Interesting book review over at Reason by Loren E. Lomasky who was once a professor at my graduate alma matter Bowling Green State University. Lomasky reviews William Galston’s 2002 work
Liberal Pluralism : The Implications of Value Pluralism for Political Theory and Practice. Galston is an interesting writer. He is a professor at the School of Public Affairs at the University of Maryland and Director of the Institute for Philosophy and Public Policy. He is not limited to academics, however, having served from 1993-1995 as President Clinton’s Deputy Assistant for Domestic Policy.
Lomasky description of the book is both provocative and intriguing:
Building on theories enunciated by Isaiah Berlin (and, a century earlier, by John Stuart Mill), Galston argues that there is no such thing as the good life. Rather, there are many good modes of human life, and no one of them outranks all the others. That is not because they are equally good or because goodness is simply in the eye of the beholder. Rather, it is because some, though not all, values are incommensurable . . . Because values are multiple and incommensurable, a liberal regime committed to supporting pluralism is superior to one wedded only to some particular conception of the good life. Its ends are not superior — incommensurability precludes such a judgment — but it does better by according respect to all the goods that merit it, not only the popular ones.

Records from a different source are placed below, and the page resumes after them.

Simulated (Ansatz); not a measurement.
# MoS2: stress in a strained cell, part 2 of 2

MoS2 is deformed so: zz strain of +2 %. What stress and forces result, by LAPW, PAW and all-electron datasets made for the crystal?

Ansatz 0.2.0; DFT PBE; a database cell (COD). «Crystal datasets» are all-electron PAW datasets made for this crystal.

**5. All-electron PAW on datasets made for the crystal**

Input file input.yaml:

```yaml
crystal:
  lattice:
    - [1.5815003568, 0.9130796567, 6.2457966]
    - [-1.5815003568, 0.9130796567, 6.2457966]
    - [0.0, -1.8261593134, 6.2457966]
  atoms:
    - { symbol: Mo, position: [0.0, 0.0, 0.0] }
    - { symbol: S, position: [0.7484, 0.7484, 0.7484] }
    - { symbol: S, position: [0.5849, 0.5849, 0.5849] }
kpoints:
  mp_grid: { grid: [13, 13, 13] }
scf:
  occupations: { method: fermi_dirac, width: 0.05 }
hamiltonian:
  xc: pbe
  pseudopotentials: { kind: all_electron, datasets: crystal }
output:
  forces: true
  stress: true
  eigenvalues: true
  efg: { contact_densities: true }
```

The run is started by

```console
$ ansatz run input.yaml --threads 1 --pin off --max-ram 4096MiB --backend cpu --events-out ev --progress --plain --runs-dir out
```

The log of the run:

It sounds like Galston is seeking out a classical liberal view that is separate from contemporary liberalism but also from a more traditionalist perspective. It sounds attractive but I am leery that it would breakdown into relativism too easily. Virtue must play a role in a well ordered society. My reading list is long already but I just might attempt to work this one in somehow.
A liberal democracy allows a formal moral code to prevail, while maintaining tolerance to minority opinions and lifetstyles.
Pluralism is not a good, in itself. It leads to disintegration; and a rigid public moral system leads to stagnation (see Islam).
So protestant christianity has done the most good for the most people by maintaining public morals, but making practice of religion a matter of choice.